The band eventually turned to Joni Mitchell's 'Court and Spark,' from the Grammy-winning 'River; The Joni Letters', bringing out Train to handle the vocals. She has a fine voice, and the band supported her well. The problem came in the extended midsection, which meandered along, seemingly lacking conviction or purpose. The band then moved on to a medly that Hancock said was needed to cover more ground. It worked OK, starting out with an unrecognized classical-leaning piece that morphed into synth-driven reading of ''Round Midnight' that eventually moved on to 'Cantaloupe Island.'
From there, the focus switched to material from the new album. Hancock made a short speech about peace through globalization and then the band moved straight into John Lennon's 'Imagine' to ram home the point. The band played the song effectively, adding a gospel feel to the proceedings that really worked. Things got a bit weird for a moment when Coliutta inserted a disco rhythm to bridge into Peter Gabriel's 'Don't Give Up' -- another pop song with a message, here sung by Greg Phillinganes. Next was Tinariwen's 'Timitant Tillay' and Bob Marley's 'Exodus,' combined as they were on the album, and the band captured the jump Tinariwen's tune particularly well. Things again went political with Bob Dylan's 'The Times They Are A-Changin'" combined with Sam Cooke's "A Change Is Gonna Come" (both on 'The Imagine Project'), and it raised the question of why Hancock kept insisting on pairing songs. Not every song should be a two-for-one, but the crowd was with him every step of the way.

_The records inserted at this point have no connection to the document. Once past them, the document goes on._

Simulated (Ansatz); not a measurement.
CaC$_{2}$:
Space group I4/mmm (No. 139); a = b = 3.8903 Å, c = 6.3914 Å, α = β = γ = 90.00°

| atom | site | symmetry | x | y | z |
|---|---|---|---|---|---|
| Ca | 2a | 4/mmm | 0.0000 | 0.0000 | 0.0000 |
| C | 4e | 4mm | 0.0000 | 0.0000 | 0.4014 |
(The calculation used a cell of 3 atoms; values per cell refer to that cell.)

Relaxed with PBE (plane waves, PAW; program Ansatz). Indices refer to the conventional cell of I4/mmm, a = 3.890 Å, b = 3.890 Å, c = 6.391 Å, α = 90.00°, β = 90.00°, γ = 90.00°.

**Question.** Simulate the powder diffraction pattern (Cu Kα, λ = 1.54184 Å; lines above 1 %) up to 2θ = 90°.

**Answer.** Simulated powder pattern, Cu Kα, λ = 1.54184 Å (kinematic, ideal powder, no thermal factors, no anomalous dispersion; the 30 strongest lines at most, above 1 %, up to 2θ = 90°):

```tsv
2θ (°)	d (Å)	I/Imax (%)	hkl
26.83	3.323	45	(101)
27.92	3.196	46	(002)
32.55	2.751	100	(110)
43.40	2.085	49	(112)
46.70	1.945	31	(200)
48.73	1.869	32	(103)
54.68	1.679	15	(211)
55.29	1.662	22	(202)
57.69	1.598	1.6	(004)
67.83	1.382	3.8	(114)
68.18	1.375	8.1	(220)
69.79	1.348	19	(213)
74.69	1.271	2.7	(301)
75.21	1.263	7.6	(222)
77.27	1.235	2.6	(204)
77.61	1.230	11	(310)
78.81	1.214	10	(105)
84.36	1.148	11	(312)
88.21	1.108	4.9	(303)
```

The set hit the two-hour mark after a few more tunes from the new album, and the band showed no signs of flagging. Another long version of 'Watermelon Man' with plenty more solos all around finished out the night.
The band played well, and Hancock gave the fans what they wanted, unless they were hoping for the band's take on 'Rockit.' It was nice to see Hancock working with younger people, just as Miles Davis did with him in the '60s, and I'll look forward to seeing this band further down the line when the set list becomes more fluid.
To say that it has been Iyer's year is an understatement thanks the universal acclaim the pianist has received for his album 'Historicity.' He brought his band from that album (bassist Stephen Crump and drummer Marcus Gilmore) to Montreal. Even though Iyer's work toes the line between cerebral and beautiful, the long-running band stuck close to the music at times, managing all of the twist and turns that go into Iyer's compositions and arrangements.
Proving that he's no jazz purist, Iyer led the band through a great version of Michael Jackson's 'Human Nature,' stretching out on it without forgetting that indelible melody, which sent a ripple of recognition through the audience when the band settled into the piece after an abstract intro. The band also tackled Julius Hemphill's 'Dogon AD,' giving this blues-influenced tune a quiet almost elegiac reading. From there the trio cranked up the energy level with an aptly named workout called 'Cardio' that nicely balanced the quieter moments that put this late set in danger of getting a little too quiet. Two other standouts from the night were Andrew Hill's 'Smoke Stack' and 'Somewhere,' from ' West Side Story,' both found on Historicity.
The night proved to be an excellent one for Iyer. The band probably didn't play its best set ever, but the mix of source material styles, the dynamic range to the playing, and the excellent pacing to the set was such that it was hard to find fault. The band went from strength to strength and the crowd ate it up, just as they should have.